The costs of such delays are extremely difficult to quantify, but critics suggest trillions of dollars of lost economic activity. In 2011, the U.S. Chamber of Commerce, the largest business lobby in the country, reviewed "351 proposed solar, wind, wave, bio-fuel, coal, gas, nuclear and energy transmission projects" -- all of which had been delayed or canceled due to what the chamber called "regulatory barriers, including inefficient review processes and the attendant lawsuits and threats of legal action."

While noting that not all of the proposed projects would -- or even should -- be ultimately approved, the chamber put their collective economic value, if operated for 20 years, at $3.4 trillion in gross domestic product. This included "$1.4 trillion in employment earnings ... and an additional one million or more jobs per year," the chamber noted.

This wouldn't necessarily come as a surprise to Dennis Duffy, an attorney and Cape Wind's vice president, who has testified before Congress on the need to streamline the environmental review process -- which for the Nantucket project involved numerous agencies often working independently, on their own timelines, including the Environmental Protection Agency, the U.S. Fish & Wildlife Service, the Coast Guard, the Army Corps of Engineers, the National Marine Fisheries Service and myriad others at both the state and federal levels.

"Part of the problem with NEPA is, when it started, it would be unusual for an environmental impact statement to exceed 100 pages," Duffy said. "It's just expanded gradually over time. The standards are not -- there's no black-and-white line as to how much work has to be done under NEPA. It's very subjective and case specific, site specific."

The final EIS for the Cape Wind project is 800 pages long.

The process is also wide open to litigious opponents who, Duffy says, are free to bring court challenges to decisions made by regulators at nearly every level of the process. "I think they made a decision that they thought if they stretch the NEPA process out and made it as costly and long as possible, that we financially would collapse and go away," Duffy said of Cape Wind's opponents. "But we didn't go away. Now, the NEPA process was painful to go through, but we now have the favorable position of defending the adequacy of an EIS which is one of the most complete and extensive anyone has ever seen."

Even so, few would argue that 12 years and counting is an efficient or economical time frame to get a project off the ground. A recent analysis by the Atlanta-based international law firm King & Spalding noted that an average of 126 new NEPA challenges were filed each year between 2001 and 2009:

    Furthermore, an average of 24 Temporary Restraining Orders (TRO) and preliminary and permanent injunctions halting projects were issued each year between 2001 and 2009. In general, NEPA plaintiffs succeed in winning NEPA cases more often than pro-development interests. And NEPA plaintiffs have six years after a "final agency action" to initiate litigation challenging the project, per the Administrative Procedure Act's statute of limitations. In one instance, the near-certainty that a project's permits would eventually be litigated under NEPA motivated Shell Oil Company to file a lawsuit challenging its own project in order to avoid waiting six years for adversaries to file suit before the statute of limitations expired.

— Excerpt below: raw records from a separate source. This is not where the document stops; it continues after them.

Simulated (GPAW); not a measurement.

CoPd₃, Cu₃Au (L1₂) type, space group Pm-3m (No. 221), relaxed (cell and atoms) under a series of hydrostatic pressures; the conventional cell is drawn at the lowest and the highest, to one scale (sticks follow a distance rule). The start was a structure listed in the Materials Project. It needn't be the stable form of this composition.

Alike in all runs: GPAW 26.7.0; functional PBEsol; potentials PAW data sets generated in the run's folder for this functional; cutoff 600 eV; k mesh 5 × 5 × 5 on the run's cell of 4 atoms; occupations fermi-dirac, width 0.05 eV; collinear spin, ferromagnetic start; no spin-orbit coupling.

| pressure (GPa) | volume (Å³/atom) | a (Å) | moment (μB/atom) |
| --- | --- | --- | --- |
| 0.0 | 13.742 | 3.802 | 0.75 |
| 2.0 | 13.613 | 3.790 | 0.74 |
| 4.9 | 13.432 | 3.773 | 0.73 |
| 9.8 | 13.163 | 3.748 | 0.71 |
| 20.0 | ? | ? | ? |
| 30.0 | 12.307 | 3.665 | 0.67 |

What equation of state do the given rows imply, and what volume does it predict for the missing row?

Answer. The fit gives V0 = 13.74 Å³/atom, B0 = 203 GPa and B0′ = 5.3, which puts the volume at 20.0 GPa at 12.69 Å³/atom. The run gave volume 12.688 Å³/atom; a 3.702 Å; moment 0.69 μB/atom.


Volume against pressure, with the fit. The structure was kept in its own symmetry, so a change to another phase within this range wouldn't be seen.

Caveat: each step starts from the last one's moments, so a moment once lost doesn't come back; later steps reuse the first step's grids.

Several proposals for streamlining NEPA review have been floated in Congress over the years, and the 2012 transportation bill included some provisions that would do just that. But not everyone agrees that NEPA itself, as written, is problematic.

Sue Reid, an environmental attorney and director of the Conservation Law Foundation's Massachusetts office, argues that the 1970 law has proved a vital tool in curbing abuses by project developers who, prior to its passage, ran roughshod over environmental interests with little scrutiny.

"Obviously I work for a shop that relies on litigation as one of many tools in our toolbox, in terms of confronting bad projects that shouldn't have passed, or shouldn't pass environmental and regulatory reviews," Reid said. "I would say that I wouldn't want to change the rules based on abuses of existing systems, and I think that's what you'd be talking about potentially here. All of these environmental groups like CLF and the Natural Resources Defense Council and the Sierra Club and Greenpeace and all these groups that engage in litigation -- not even periodically but regularly -- do so relatively surgically, and we look for when there's a problem with a proposed development project or a regulatory process. We focus on the biggest issues and target those and go after them, when necessary, with litigation."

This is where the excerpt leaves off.